Shinoridate Castle (志苔館)

Shinoridate Castle is the ruin of a Medieval castle in Hakodate City, Hokkaido. It is one of the Donan Juni Kan (12 castles of the Oshima Peninsula) that are thought to have been established by the Kobayashi clan. It is designated as a national historic site.


It stands on a hill with the old Shinori-gawa River to the west, valleys and dales to the east and the sea to the south.

Summary of the Ruins

Excavations were conducted by the Hakodate City Board of Education from 1983 to 1985.

The ruins take advantage of the natural terrain, surrounded by earthen walls and a dry moat shaped like a yagen mortar or box yagen mortar. As a whole, it has a rectangle shape. The interior measures approximately 70-80m from east to west, and approximately 50-65m from north to south, with a surface area of approximately 4,100 square meters. The remains of buildings with hottatebashira (earthfast posts) and wells have been found within the kuruwa (castle walls). The earthen walls are about 4.0 to 4.5 meters high in the northern side and about 1.0 to 1.5 meters high in the southern side. In the northern and western sides, which are outside of the earthen walls, there is a dry moat that is approximately 3.5m deep at its deepest point.

Excavations have unearthed ceramics and porcelain including celadon porcelain, white porcelain, Suzu-yaki pottery, Echizen-yaki pottery and Koseto style pottery which mainly date from the first half of the 15th century. The ages of these artefacts are consistent with the date of the fall of Shinoridate Castle (1457) in the Battle of Koshamain of the same year recorded in "Shinra no Kiroku".

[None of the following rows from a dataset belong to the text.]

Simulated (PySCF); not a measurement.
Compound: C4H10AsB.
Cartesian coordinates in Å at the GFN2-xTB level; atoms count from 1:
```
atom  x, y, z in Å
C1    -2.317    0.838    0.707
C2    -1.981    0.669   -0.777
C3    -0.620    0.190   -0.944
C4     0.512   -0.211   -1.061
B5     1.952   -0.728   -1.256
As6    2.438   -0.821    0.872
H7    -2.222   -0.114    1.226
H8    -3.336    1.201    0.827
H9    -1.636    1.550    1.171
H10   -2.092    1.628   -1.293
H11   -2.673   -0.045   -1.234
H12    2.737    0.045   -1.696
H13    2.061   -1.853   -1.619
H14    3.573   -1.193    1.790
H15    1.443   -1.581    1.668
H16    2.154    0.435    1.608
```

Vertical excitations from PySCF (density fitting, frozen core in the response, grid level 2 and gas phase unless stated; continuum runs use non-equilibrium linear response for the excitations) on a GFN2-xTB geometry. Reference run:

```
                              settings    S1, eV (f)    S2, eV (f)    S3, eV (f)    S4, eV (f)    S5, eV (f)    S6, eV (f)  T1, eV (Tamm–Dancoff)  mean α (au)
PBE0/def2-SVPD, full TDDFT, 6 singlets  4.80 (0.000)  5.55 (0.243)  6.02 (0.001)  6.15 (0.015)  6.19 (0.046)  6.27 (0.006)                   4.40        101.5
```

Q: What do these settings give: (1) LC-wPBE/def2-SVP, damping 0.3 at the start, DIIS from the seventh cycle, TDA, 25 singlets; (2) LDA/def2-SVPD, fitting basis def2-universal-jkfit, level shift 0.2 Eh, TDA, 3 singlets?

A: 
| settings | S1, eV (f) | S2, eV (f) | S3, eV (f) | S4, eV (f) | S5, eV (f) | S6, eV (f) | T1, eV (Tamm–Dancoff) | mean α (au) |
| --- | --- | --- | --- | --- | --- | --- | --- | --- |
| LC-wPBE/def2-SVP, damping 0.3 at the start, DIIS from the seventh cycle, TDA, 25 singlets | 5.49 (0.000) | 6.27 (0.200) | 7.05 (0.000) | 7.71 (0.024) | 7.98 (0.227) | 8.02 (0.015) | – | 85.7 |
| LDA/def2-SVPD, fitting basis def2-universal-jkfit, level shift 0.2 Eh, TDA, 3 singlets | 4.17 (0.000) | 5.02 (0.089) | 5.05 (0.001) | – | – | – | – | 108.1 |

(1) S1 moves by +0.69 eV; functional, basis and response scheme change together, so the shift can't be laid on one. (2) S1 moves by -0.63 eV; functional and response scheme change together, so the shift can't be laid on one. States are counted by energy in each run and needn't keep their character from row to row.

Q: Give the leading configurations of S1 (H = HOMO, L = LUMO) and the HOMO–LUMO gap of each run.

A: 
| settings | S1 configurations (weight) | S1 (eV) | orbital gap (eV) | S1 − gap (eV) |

Designation as a Historic Site

The site was designated as a national historic site on August 9, 1934.

In May 1971, the koshiguruwa (compound bounded by earthen walls), the moat, valleys and dales were additionally designated as a national historic site.

The Excavation of a Large Number of Chinese Coins

In 1968, three large Echizen-yaki and Suzu-yaki jars which are assumed to have been buried were excavated at a site 100m southwest of Shinoridate Castle. About 370,000 coins, most of which were Chinese copper coins, were found in the jars. They were nationally designated an Important Cultural Property as "Hokkaido Shinori Chusei Iko Shutsudosen" (lit. Coins Excavated from Medieval Remains in Shinori, Hokkaido), and are deposited at Hakodate Municipal Museum.